War

Separation anxiety

Friday, 10 August, 2012, 9:46pm

It is hard not to see the violence in southern Thailand as anything other than a looming quagmire. In international terms, the Muslim separatist violence represents something of a forgotten war - a long-simmering, primarily local dispute that has yet to threaten Thailand's 'land of smiles' image.


On the ground in the deep south, the reality is far different. The toll of death beats to a daily rhythm: a bomb in a playground, a grenade lobbed into a popular noodle stall, a street-side assassination of a soldier, teachers taken hostage. Thailand is a proudly free country and yet in the south children now travel to school under guard with armed soldiers; Buddhist monks pray in fortified temples behind barbed wire and sandbags.

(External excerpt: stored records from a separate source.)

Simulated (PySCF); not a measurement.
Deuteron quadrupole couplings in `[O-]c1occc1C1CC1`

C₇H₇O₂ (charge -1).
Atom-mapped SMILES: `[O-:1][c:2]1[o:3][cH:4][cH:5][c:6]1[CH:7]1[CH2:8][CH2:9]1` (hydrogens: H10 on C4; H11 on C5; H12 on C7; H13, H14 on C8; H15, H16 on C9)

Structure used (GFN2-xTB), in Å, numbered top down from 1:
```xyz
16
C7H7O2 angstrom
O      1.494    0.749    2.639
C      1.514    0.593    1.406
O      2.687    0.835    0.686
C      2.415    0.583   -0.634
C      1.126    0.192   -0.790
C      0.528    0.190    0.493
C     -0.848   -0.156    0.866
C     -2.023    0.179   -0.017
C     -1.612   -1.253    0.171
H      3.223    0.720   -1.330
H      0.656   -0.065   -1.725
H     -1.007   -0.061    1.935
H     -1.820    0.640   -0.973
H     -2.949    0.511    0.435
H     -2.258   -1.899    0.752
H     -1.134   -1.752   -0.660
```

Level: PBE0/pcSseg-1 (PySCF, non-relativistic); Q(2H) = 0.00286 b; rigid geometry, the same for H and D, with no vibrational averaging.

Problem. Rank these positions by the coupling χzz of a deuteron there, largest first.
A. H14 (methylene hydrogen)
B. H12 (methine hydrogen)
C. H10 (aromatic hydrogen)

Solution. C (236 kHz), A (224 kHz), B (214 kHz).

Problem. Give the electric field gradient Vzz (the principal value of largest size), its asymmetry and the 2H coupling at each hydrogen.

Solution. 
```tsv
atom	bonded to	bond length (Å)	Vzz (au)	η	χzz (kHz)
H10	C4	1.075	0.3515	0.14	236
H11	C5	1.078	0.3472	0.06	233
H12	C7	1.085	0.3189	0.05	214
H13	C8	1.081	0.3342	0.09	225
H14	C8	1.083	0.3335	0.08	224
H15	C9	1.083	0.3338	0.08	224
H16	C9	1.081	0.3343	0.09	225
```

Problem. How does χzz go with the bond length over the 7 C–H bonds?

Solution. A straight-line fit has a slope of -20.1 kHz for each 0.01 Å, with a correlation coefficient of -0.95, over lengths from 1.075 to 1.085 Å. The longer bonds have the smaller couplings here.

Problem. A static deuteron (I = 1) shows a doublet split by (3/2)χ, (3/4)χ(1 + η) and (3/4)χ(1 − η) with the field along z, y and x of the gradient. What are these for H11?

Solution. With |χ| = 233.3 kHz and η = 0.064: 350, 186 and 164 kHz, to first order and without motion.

Since January 2004, deaths linked to the Muslim separatist insurgency have reached at least 1,300. Private security sector estimates warn the figure could be 50 per cent higher.


Talking to community leaders, military officials, politicians, analysts and ordinary Buddhists and Muslims alike, it is clear no easy solution lies ahead, despite the on-going state of emergency. Many fear the situation could get considerably worse before it starts to get better.


The uncertainty stems in part from the shadowy nature of the insurgency. In classic style, its leadership remains elusive, never coming forward to claim responsibility for the insurgents' actions, much less outline any political or military aims.


Yet the violence continues, betraying signs of an operation that appears both increasingly organised and willing to shatter previously held taboos, beheading monks inside temples and taking the fight inside schools.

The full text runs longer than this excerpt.